Developer Cliques Challenge

Note: Maintainability analyzed by bundler-audit, reek, rubocop and flog gems

Codeship Status for adriancm/developer_cliques_challenge Maintainability Test Coverage

Install

gem install developer_cliques

In gemfile

gem 'developer_cliques'

Get Started

It needs configure Twitter API keys. Apply for a Developer or Enterprise Account and create an App in Twitter Developers platform.

Create a .env file with this data from Twitter.

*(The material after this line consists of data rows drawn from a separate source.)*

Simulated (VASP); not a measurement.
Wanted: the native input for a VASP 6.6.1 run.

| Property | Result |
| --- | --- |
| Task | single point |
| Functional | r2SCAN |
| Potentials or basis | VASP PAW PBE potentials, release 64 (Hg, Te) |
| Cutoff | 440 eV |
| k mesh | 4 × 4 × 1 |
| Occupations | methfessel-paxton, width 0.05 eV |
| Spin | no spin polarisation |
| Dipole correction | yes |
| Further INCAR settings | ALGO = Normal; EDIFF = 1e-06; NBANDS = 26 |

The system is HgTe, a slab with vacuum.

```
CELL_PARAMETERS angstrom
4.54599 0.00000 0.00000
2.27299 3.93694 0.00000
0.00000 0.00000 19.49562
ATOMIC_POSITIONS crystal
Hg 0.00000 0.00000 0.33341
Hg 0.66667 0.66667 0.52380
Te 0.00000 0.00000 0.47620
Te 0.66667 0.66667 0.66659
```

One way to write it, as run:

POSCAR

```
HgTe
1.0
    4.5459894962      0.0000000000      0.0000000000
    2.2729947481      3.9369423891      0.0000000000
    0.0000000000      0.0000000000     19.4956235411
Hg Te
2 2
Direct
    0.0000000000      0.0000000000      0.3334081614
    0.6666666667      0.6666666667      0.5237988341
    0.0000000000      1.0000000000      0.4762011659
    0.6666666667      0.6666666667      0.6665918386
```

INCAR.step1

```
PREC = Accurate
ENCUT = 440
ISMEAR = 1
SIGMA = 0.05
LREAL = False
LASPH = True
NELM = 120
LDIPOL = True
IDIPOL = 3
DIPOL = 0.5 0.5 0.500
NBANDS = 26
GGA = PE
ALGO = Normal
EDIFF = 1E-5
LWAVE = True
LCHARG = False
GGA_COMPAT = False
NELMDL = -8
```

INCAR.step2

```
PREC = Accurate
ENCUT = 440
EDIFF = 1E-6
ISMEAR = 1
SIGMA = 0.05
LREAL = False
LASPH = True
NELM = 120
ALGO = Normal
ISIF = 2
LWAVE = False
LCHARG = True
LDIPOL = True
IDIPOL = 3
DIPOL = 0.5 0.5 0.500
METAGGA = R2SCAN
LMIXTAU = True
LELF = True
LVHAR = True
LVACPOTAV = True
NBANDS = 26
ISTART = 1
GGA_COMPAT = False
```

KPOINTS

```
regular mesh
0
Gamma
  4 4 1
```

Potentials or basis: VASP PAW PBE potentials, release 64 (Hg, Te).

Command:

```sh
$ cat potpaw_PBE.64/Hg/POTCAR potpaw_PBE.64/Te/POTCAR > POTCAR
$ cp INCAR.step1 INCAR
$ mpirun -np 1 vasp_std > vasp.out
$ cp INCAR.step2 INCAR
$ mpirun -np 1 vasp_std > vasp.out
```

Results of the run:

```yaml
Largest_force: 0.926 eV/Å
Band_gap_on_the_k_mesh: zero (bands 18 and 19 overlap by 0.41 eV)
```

TWITTER_CONSUMER_KEY=<YOUR_CONSUMER_KEY>
TWITTER_CONSUMER_SECRET=<YOUR_CONSUMER_SECRET>
TWITTER_ACCESS_TOKEN=<YOUR_ACCESS_TOKEN>
TWITTER_ACCESS_TOKEN_SECRET=<YOUR_ACCESS_TOKEN_SECRET>

An example input file usernames:

user1
user2
...
usern 

Execute command devcliques with selected input file:

devcliques -f usernames

You also could choose an environment vars file from another directory or name:

devcliques -f username -e /path/to/my_env_vars_file

Build and Test inside Docker container

Note: Use this if you don't want to install Ruby and dependencies in your machine

Build container and run:

docker-compose up -d

Execute rspec:

docker exec -t developer_cliques_base_ruby_1 rspec

Install dependencies

bundle install

Run tests

rspec

Notes

  • The free version of the Twitter API allows me 1 request every 15 minutes from the 'friends' and 'followers' endpoints. I don't know if I'm missing something, but as much as I have read and reread, it seems to be the case. This has complicated my tests, and there is one test that is currently there but not executed, and the others mock the response from Twitter.

  • ConnectedDevelopers#generate_graph: I have incorporated Promises when generating the graph, but these use a common hash upon which the graph is built. Due to the GIL of MRI and the use of 'concurrent-ruby' (which reimplements Array, Hash, etc.), the use of a mutable object asynchronously is Thread-Safe. The algorithm is O(n^2/2), and the benefit is a division by 2, but it still remains n^2. That's why I was thinking of refactoring this part so that each promise manages local variables and although there would be a small loss of performance, the code would be simpler, more robust, and elegant.

  • QA and CI: The tests cover the highest percentage of code but only the success cases; I have not started to do a deep battery of tests. The most critical points are the generation of the graph and then the Bron-Kerbosch algorithm; that's where I would have dedicated my efforts to cover all possible cases. The project comes with continuous integration using Codeship, test execution, coverage, static code analysis with Code Climate (Reek, Rubocop, Flog, Bundle-Audit). Bundle-Audit also checks that there are no dependencies with security flaws.

  • Docker: There is a Dockerfile and a docker-compose; I have this container to play around without having to install Ruby and this project's dependencies on the machine. It's a pretty quick way to work.

  • Gem: The project is packaged in gem format and uploaded to Rubygems. It installs easily and you can execute the 'devcliques' command wherever you want.

  • Logging: A log file called 'application.log' is generated where the script is executed.

  • Metaprogramming: There is a bit in the AppLogger, it was useful.

  • SOLID: I have tried to give a single responsibility to each class and used dependency injection.